Indian Socialism Breeds Sectarianism
DECEMBER 01, 2002 by CHRISTOPHER LINGLE
In a classic case of deflecting blame for their own shortcomings, politicians in India have identified the size of the population as the country’s biggest problem. This disingenuous position was stated in a unanimous resolution issued by the Indian parliament in 1997 on the 50th anniversary of independence.
It is hard to imagine a more cynical or despicable lie. If left free from the extensive interferences of various levels of government, the energy and creativity of the Indian people could soon allow them to be among the richest on earth.
Indians are not poor because there are too many of them; they are poor because there are too many regulations. India’s greatest problems arise from a political culture guided by socialist instincts, on the one hand, and an imbedded legal obligation, on the other hand.
While India’s political culture reflects the beliefs of its founding fathers, there is the additional matter of the modified preamble to its constitution that specifies: “India is a sovereign, secular, socialist republic.”
It was Indira Gandhi who had the words “socialist” and “secular” added in the late 1970s. At the same time, she also amended the Representation of Peoples Act to require that all recognized and registered parties must swear by this preamble. Since all parties must stand for socialism, there are no parties that espouse classical liberalism, yet there are numerous communist parties.

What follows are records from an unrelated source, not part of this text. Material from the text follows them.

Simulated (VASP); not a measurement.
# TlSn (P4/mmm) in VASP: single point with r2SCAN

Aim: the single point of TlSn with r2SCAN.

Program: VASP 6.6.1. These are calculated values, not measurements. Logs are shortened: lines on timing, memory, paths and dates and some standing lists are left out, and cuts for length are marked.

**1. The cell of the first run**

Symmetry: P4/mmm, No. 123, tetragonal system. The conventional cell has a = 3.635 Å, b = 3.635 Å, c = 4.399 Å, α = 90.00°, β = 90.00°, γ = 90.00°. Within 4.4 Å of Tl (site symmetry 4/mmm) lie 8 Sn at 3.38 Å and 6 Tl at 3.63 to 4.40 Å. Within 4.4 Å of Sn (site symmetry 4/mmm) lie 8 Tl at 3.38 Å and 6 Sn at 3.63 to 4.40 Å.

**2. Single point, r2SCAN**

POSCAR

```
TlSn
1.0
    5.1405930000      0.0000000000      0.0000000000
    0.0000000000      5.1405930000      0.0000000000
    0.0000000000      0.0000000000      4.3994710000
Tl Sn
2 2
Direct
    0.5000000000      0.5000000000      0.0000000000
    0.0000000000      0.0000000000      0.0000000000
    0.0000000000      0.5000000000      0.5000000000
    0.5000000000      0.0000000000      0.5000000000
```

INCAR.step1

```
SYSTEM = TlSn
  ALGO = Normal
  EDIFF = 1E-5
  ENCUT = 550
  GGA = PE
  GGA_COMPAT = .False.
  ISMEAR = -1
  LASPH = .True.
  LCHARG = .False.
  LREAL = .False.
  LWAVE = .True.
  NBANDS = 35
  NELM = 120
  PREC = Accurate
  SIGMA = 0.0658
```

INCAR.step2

While one can appreciate the difficulty of abandoning ideas with such honored lineage, the fact that socialism has been widely discredited and abandoned in most places should prompt Indians to reconsider this commitment.
Despite evidence of its failure as an economic system, many socialists who carry on do so by trying to proclaim that their dogma reinforces certain civic virtues. A presumed merit of socialism is that it aims to nurture a greater sense of collective identity by suppressing the narrow self-interest of individuals. However, this aspect of socialism lies at the heart of its failure both as a political tool as well as the basis for economic policy.
Let’s start with the economic failures of socialism. Most of the grand experiments have been ignominiously abandoned or recast in tortured terms such as the “third way,” which defers to the importance of markets and individual incentives.
Unfortunately, it took a great deal of human suffering before socialists abandoned their mission of trying to create an economic system on the basis of collective goals. It seems that socialist ideologues are impervious to evidence that their system inspires even more human misery in the civic realm.
This is because socialism provides the political mechanism and legitimacy by which people identify themselves as members of groups. While it may suit the socialist agenda to create them-and-us scenarios relating to workers and capitalists, or peasants and urban dwellers, this logic is readily converted to other types of divisions. Asserting group rights over individual rights can lead to the sort of injustices associated with apartheid in South Africa or genocide in other parts of the world.
In the case of India’s socialist state, competition for power has increasingly become identified with religion or ethnicity. Political parties based on religion are inevitably exclusionary and conservative. These narrow concepts of identity work against social cooperation since such political forces cannot accommodate modern notions of universalist values.
Socialism also sets the stage for populist promises to take from one group to support another. And so it is that socialist ideology provided the beginnings of a political culture that has evolved into a sectarian populism that has wrought cycles of communal violence. Populism, with its solicitations of political patronage, whether based on nationalism or some other ploy, is also open to corruption.
Like its evil twin, populism, socialism creates false expectations among the poor that cannot be fulfilled and promotes other forms of divisiveness. A common assertion made by public officials is that poverty can be decreased or that social justice served by taking away from the rich or by passing laws to raise wages. However, this assertion misleads the poor into believing that their condition can and should be legislated away. In response to these signals, the poor demand to be given ever more as a right arising from their identity within a group.
By promoting the misleading idea that income and wealth redistribution can reduce poverty, socialism ignores the fact that poverty is man’s default condition and it persists because of low economic growth and insufficient capital formation. As in most emerging market economies, India has too many policies that hinder private investment.
One of the lessons of the global economy is that only private initiatives can create sustainable economic growth and employment. Long-term investments by entrepreneurs are stunted when capricious actions of governments arise from a populist agenda.
Instead of listening to socialist denunciations of globalization, poverty-stricken citizens around the world should realize that their economies suffer from failures of governance. Poor policy decisions are being made within an increasingly defective “institutional infrastructure” that frustrates investors seeking evidence of growth potential.
At issue is nothing less than the role of the state. Should the Indian state be used as a mechanism to protect the freedoms and rights of individuals living under a general law? Or should the state be a vehicle for groups to gain power and use it to further their own narrow ends? It should be clear that the latter approach will lead to the destruction of India’s society, while the former will allow it to survive.
Christopher Lingle is professor of economics at Universidad Francisco Marroquín in Guatemala and global strategist for eConoLytics.com.